As with the previous level, the entities are in reality groups or sets of people, places, or things; however these groups may be much smaller and much narrower in definition than they were at the enterprise level.   For instance, it may be relevant to a company to differentiate between types of customers, such as between institutional and retail in the brokerage industry; between subscription and mail-order in the publishing industry; between different types of products, such as spare parts and finished items, or between elemental parts and sub-assemblies.

In some cases the various entities may be differentiated by the role they play with respect to the firm.  For instance the analysis might make distinctions among executive managers, middle managers, clerical workers, professionals, and sales personnel, between full-time and part-time workers, between salaried and hourly workers, or between union and nonunion workers.

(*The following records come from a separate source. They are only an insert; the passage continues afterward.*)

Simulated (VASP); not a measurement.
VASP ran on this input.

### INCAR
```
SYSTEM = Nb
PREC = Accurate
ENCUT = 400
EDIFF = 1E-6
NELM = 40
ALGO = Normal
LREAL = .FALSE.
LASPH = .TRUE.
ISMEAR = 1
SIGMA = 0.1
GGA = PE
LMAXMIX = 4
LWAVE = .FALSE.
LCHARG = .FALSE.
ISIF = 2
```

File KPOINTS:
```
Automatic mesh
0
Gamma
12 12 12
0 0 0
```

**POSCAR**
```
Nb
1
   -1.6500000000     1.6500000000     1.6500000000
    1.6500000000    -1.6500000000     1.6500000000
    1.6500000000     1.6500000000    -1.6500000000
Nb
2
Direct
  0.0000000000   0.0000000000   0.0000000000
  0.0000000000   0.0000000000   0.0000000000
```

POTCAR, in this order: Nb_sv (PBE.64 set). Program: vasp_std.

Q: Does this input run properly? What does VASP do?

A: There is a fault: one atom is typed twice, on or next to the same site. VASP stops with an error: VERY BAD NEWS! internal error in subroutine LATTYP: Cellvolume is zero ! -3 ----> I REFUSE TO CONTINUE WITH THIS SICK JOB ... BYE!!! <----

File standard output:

Distinctions can be made with respect to functions, e.g., among production, sales, engineering, and back office personnel.  In each of these cases, although the people in each category are all employees, they are treated differently by the firm or they play different roles with respect to the business of the firm.

As each distinct subclassification of entity is identified, it should be named.   As with the enterprise level, each of the entities identified at this level should be related to at least one other entity, and may be related to many other entities.   At this level each specific relationship which exists between each pair of entities is identified and named.

Except for recursive relationships (those where individual instances of the entity are related to other entities of the same type), each relationship should be between two entities of different types.  In addition each relationship must have a name that is descriptive of the particular relationship between the two entities being joined.

Entity-relationship-attribute level

The third, or entity-relationship attribute, level is similar to the second-level diagram with the exception that attributes are identified for both the entities and the relationships.   Each attribute is named, and that name is indicative of the type of information which that attribute represents.   For a person entity these attribute names might be family information, residence information, physical description, hobbies, clothing sizes, etc.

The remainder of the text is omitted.